* mapping files for iommufd
@ 2024-08-12 18:09 Steven Sistare
2024-08-12 18:40 ` Jason Gunthorpe
0 siblings, 1 reply; 7+ messages in thread
From: Steven Sistare @ 2024-08-12 18:09 UTC (permalink / raw)
To: Alex Williamson, Jason Gunthorpe; +Cc: iommu
I have been using QEMU to test legacy vfio vs iommufd compatibility vfio.
I find that backing guest memory with an ext4 file /root/guest.ram
succeeds for legacy but fails for iommufd, with EFAULT in
IOMMU_IOAS_MAP -> ... __get_user_pages -> check_vma_flags. Ditto for a
hugetlbfs file. This is with unmodified kernels, no live update changes.
Is this expected?
(a tmpfs file works fine, as does memory-backend-memfd).
- Steve
^ permalink raw reply [flat|nested] 7+ messages in thread
* Re: mapping files for iommufd
2024-08-12 18:09 mapping files for iommufd Steven Sistare
@ 2024-08-12 18:40 ` Jason Gunthorpe
2024-08-12 18:56 ` Steven Sistare
0 siblings, 1 reply; 7+ messages in thread
From: Jason Gunthorpe @ 2024-08-12 18:40 UTC (permalink / raw)
To: Steven Sistare; +Cc: Alex Williamson, iommu
On Mon, Aug 12, 2024 at 02:09:11PM -0400, Steven Sistare wrote:
> I have been using QEMU to test legacy vfio vs iommufd compatibility vfio.
> I find that backing guest memory with an ext4 file /root/guest.ram
> succeeds for legacy but fails for iommufd, with EFAULT in
> IOMMU_IOAS_MAP -> ... __get_user_pages -> check_vma_flags. Ditto for a
> hugetlbfs file. This is with unmodified kernels, no live update changes.
>
> Is this expected?
Yes - I'm surprised that VFIO is not failing though?
/*
* Writing to file-backed mappings which require folio dirty tracking using GUP
* is a fundamentally broken operation, as kernel write access to GUP mappings
* do not adhere to the semantics expected by a file system.
*
* Consider the following scenario:-
*
* 1. A folio is written to via GUP which write-faults the memory, notifying
* the file system and dirtying the folio.

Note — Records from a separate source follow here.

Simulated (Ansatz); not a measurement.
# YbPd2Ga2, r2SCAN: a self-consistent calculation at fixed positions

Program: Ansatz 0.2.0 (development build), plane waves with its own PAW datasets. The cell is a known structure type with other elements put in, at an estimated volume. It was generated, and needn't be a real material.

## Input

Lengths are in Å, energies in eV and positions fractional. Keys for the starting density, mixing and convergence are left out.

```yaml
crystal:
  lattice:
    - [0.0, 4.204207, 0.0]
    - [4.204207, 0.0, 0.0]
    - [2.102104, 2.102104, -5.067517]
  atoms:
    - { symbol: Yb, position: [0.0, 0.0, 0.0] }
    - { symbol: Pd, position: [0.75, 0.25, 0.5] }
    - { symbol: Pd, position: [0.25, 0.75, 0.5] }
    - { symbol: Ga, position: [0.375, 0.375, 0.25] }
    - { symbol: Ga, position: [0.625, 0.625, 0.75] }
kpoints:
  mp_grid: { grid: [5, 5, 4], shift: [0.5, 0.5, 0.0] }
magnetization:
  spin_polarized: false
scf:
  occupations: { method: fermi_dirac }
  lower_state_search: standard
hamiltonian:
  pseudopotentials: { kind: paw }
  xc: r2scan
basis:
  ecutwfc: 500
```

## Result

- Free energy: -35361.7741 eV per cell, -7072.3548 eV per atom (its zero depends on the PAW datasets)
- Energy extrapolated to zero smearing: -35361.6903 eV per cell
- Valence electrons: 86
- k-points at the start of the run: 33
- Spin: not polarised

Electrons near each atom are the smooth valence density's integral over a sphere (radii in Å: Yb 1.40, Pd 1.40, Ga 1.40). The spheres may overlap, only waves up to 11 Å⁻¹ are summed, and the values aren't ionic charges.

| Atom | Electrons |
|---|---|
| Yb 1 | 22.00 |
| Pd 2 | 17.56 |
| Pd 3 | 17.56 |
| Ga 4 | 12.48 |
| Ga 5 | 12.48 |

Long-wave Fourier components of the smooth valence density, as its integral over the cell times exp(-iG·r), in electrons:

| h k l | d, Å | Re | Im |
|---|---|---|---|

* 2. Later, writeback is triggered, resulting in the folio being cleaned and
* the PTE being marked read-only.
* 3. The GUP caller writes to the folio, as it is mapped read/write via the
* direct mapping.
* 4. The GUP caller, now done with the page, unpins it and sets it dirty
* (though it does not have to).
*
* This results in both data being written to a folio without writenotify, and
* the folio being dirtied unexpectedly (if the caller decides to do so).
*/
static bool writable_file_mapping_allowed(struct vm_area_struct *vma,
unsigned long gup_flags)
{
Why doesn't that fail in the VFIO case? I didn't notice anything
special there that would make it work???
I recall we talked about allowing old stuff to keep working but I
don't see any implementation of that?
Jason
^ permalink raw reply [flat|nested] 7+ messages in thread
* Re: mapping files for iommufd
2024-08-12 18:40 ` Jason Gunthorpe
@ 2024-08-12 18:56 ` Steven Sistare
2024-08-12 21:05 ` Alex Williamson
0 siblings, 1 reply; 7+ messages in thread
From: Steven Sistare @ 2024-08-12 18:56 UTC (permalink / raw)
To: Jason Gunthorpe; +Cc: Alex Williamson, iommu
On 8/12/2024 2:40 PM, Jason Gunthorpe wrote:
> On Mon, Aug 12, 2024 at 02:09:11PM -0400, Steven Sistare wrote:
>> I have been using QEMU to test legacy vfio vs iommufd compatibility vfio.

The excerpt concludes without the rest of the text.